Patrick Bailey fouled off one 3-2 fastball. He sent the next pitch, another heater, back to the net. The St. Louis reliever on the other side of this battle, Chris Stratton, then turned to a curveball, and Bailey fought that pitch off, too.
This chess match went on for 11 pitches. Stratton fired, Bailey fouled. Finally, after fighting off five straight two-strike offerings, Bailey lined a fastball that caught just a little too much of the plate for a double into left field, winning the battle and setting the table for a game-deciding rally in the top of the eighth inning.
With another two-strike poke into center, Brandon Crawford singled Bailey home to score the go-ahead run in a 4-3 win over the Cardinals on Monday in the first game of a three-game series at Busch Stadium, delivering his second late-inning, go-ahead hit in the past week.
The big hit came from Crawford, but Mitch Haniger also drove in a pair and Wilmer Flores reached base three times.
Golf
Senator asks LIV, PGA for merger information >> The leader of a Senate subcommittee is demanding the PGA Tour and Saudi Arabia’s LIV Golf present records about negotiations that led to their new agreement and plans for what golf will look like under the arrangement.
Sen. Richard Blumenthal, D-Conn., sent letters Monday to PGA Tour Commissioner Jay Monahan and LIV CEO Greg Norman spelling out the “serious questions regarding the reasons for and terms behind the announced agreement.”

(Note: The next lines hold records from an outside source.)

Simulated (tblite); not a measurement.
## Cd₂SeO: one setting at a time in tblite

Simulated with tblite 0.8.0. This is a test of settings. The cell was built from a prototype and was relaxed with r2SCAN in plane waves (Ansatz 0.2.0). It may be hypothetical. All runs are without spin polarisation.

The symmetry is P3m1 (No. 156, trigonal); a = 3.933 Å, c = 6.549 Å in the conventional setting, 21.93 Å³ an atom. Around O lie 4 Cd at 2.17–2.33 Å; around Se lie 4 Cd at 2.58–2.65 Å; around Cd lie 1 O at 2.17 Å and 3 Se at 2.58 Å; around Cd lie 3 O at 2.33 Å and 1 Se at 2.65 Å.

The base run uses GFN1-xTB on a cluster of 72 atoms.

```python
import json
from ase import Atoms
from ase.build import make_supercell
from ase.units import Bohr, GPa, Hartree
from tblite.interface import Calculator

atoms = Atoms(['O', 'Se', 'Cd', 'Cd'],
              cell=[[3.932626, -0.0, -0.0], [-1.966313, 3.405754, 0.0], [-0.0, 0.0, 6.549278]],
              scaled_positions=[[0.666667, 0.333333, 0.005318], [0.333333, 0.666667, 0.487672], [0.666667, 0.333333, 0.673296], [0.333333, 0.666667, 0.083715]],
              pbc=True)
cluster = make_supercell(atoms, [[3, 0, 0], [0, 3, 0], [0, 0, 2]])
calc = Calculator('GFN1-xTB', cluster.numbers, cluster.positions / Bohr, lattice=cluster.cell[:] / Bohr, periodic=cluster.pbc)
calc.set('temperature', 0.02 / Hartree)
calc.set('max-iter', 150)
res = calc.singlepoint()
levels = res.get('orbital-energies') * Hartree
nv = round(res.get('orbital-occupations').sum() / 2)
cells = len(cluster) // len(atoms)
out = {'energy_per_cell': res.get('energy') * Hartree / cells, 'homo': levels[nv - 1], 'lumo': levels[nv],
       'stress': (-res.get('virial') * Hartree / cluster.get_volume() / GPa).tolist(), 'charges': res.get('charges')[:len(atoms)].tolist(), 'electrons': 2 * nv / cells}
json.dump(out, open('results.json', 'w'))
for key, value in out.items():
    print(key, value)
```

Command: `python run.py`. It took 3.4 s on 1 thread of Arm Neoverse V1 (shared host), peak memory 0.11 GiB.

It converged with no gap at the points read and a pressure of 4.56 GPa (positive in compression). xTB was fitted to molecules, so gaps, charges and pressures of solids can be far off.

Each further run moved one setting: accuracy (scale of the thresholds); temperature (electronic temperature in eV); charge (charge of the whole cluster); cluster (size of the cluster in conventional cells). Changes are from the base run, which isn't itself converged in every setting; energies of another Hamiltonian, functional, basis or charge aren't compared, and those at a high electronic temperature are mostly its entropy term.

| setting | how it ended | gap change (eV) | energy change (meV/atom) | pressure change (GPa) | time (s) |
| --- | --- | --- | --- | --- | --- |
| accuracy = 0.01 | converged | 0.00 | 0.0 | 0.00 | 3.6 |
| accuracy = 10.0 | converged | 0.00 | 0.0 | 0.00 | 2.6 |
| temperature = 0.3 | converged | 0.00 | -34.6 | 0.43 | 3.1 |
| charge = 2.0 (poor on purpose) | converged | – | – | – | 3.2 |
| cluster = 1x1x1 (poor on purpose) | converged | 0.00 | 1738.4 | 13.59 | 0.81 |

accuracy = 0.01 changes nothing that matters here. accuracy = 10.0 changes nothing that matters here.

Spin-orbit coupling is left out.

Blumenthal, who is chairman of the Senate Permanent Subcommittee on Investigations, said he also wanted to hear the tour’s plans to retain its tax-exempt status.
Last week, LIV and the tour stunned the golf world by agreeing to merge the PGA Tour and European tour with the Saudi golf interests, while also dropping all lawsuits between the parties. The governor of Saudi Arabia’s sovereign wealth fund, which bankrolls LIV, will join the PGA Tour board of directors and lead a new business venture as its chairman. The PGA Tour itself will remain a tax-exempt entity.
It was a move expected to receive scrutiny from federal regulators and lawmakers, and the launch of a Senate investigation is among the first dominoes to fall.
Honors
Sharks’ Marleau, Quakes’ Wondolowski headline San Jose Sports Hall of Fame Class of 2023 >> There may not be two players more closely associated with San Jose professional sports than Patrick Marleau and Chris Wondolowski.
It’s fitting, then, that the two will enter the San Jose Sports Hall of Fame together.
Marleau and Wondolowski will be half of the four-person Class of 2023, the San Jose Sports Authority announced. They will be joined by two South Bay natives in former All-Star pitcher Dave Stieb and U.S. soccer star Lorrie Fair.
Marleau was a key piece of San Jose’s surge to the top of the NHL and helped the Sharks reach their only Stanley Cup Finals in 2016. Wondolowski broke the MLS record for most goals in a career in 2019 and finished his MLS career after 2021 with 171 goals.
Softball
Oklahoma ace Bahl announces plans to transfer >> Just days after leading Oklahoma’s softball team to its third straight national title, pitcher Jordy Bahl announced on social media that she is transferring and heading back to her home state of Nebraska.
Bahl is from Papillion, a suburb of Omaha, Nebraska’s largest city. She did not say which school she will play for, but there are three Division I programs in the state: Nebraska, Creighton and Omaha. Nebraska and Omaha reached the NCAA Tournament and lost in regional play this season. Creighton went 22-31.
Soccer
Turner only World Cup regular starter named to US Gold Cup roster >> Just four players who appeared for the U.S. at last year’s World Cup are on a largely junior varsity roster announced for the CONCACAF Gold Cup, including just one regular starter: goalkeeper Matt Turner.
The 23-man roster selected by new interim coach B.J. Callaghan for the championship of the Confederation of North and Central America and the Caribbean has three others who saw limited World Cup time: forwards Jesús Ferreira and Jordan Morris, and right back DeAndre Yedlin. Three additional players were on the World Cup roster without getting into a match: goalkeeper Sean Johnson, defender Aaron Long and midfielder Cristian Roldan.